This deprecated node enriches a large data set (left table) with a small data set (right table) by joining the two data sets based on common fields.
The Lookup node works in a similar way to the Join node and the Merge node and is an optimization of the inner and left joins.
An advantage of using the Lookup node is that the input data sets do not need to be sorted prior to using the node; however, the entire data set from the right table is loaded into memory, therefore, it is only recommended for use with a small data set on the right input. If you want to join two large data sets, it is recommend that you use the Merge node.
To merge two data sets using the Lookup node, in the InputKey property, specify the field names from the first (main) input data set that you want to base the join on. Then, in the LookupKey property, specify the input fields from the second (smaller) data set that you want to base the join on.
You can also use the Lookup node to join a single record (containing potentially multiple fields) to all the records in the other data set. In this case, enter 1
or true
in both the InputKey and LookupKey properties.
For advanced users, it is also possible to define additional filtering criteria to be applied by the Lookup node while the data sets are merged; you can do this by entering Data360 Analyze Script in the Script property. See the Transform (Deprecated) or Split (Deprecated) node help topics for more information on the types of Script statements that can be used to refine your output.

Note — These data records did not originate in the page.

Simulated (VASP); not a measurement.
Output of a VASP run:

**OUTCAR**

In the output, if a left orphan is found, that is, if a record is not found in the lookup (right) data set, the right row contains a NULLvalue. When a match is found, both sides contain data.
Example
You have the following main data set containing a list of customers and locations:
Townstring | Customer_Namestring |
---|---|
Liverpool | Derek |
Leeds | Simon |
Sheffield | Alison |
Chester | David |
Liverpool | Emma |
Liverpool | Jane |
Chester | Mark |
Sheffield | Holly |
Sheffield | Stephen |
Liverpool | Wendy |
Leeds | Adrian |
You want to enrich this data set with the name of the sales representative that is responsible for each customer:
townstring | sales_repstring |
---|---|
Liverpool | Jon |
Chester | Adam |
Sheffield | Paul |
Leeds | Claire |
In the InputKey property, type:
Town
In the LookupKey property, type:
town
The output contains the following merged data set showing the areas that each sales rep are responsible for:
Townstring | Customer_Namestring | sales_repstring |
---|---|---|
Liverpool | Derek | Jon |
Leeds | Simon | Claire |
Sheffield | Alison | Paul |
Chester | David | Adam |
Liverpool | Emma | Jon |
Liverpool | Jane | Jon |
Chester | Mark | Adam |
Sheffield | Holly | Paul |
Sheffield | Stephan | Paul |
Liverpool | Wendy | Jon |
Leeds | Adrian | Claire |
Properties
InputKey
Specify an expression or field name to determine the names of the input fields from the first (main) input data set that you want to base the join on.
A value is required for this property.
LookupKey
Specify an expression or field name to determine the names of the input fields from the lookup (smaller) data set that you want to base the join on.
A value is required for this property.
Script
Optionally specify Script to define additional filtering criteria to be applied by the Lookup node while the data sets are merged. The default code in the Script property outputs all records from the left input along with any matching fields from the right input.
The Script property is evaluated once for every row of data, regardless of whether or not a match is found.
If you only want to output fields that are found in both data sets, uncomment the line that states "where matchIsFound" (the matchIsFound variable is only true when a row in the main data set matches a row in the lookup data set).
DuplicateKeyBehavior
Optionally specify what to do if there are duplicate records in the lookup (right) data set, based on the values specified in the LookupKey property. Choose from:
- Error - The node fails when it encounters a duplicate value.
- Log - A warning is logged for each duplicate value. The lookup row that is emitted is the first match found.
- Ignore - The first matching lookup value is used and no warning or error is logged.
The default value is Error.
Inputs and outputs
Inputs: data, lookup.
Outputs: out1, multiple optional.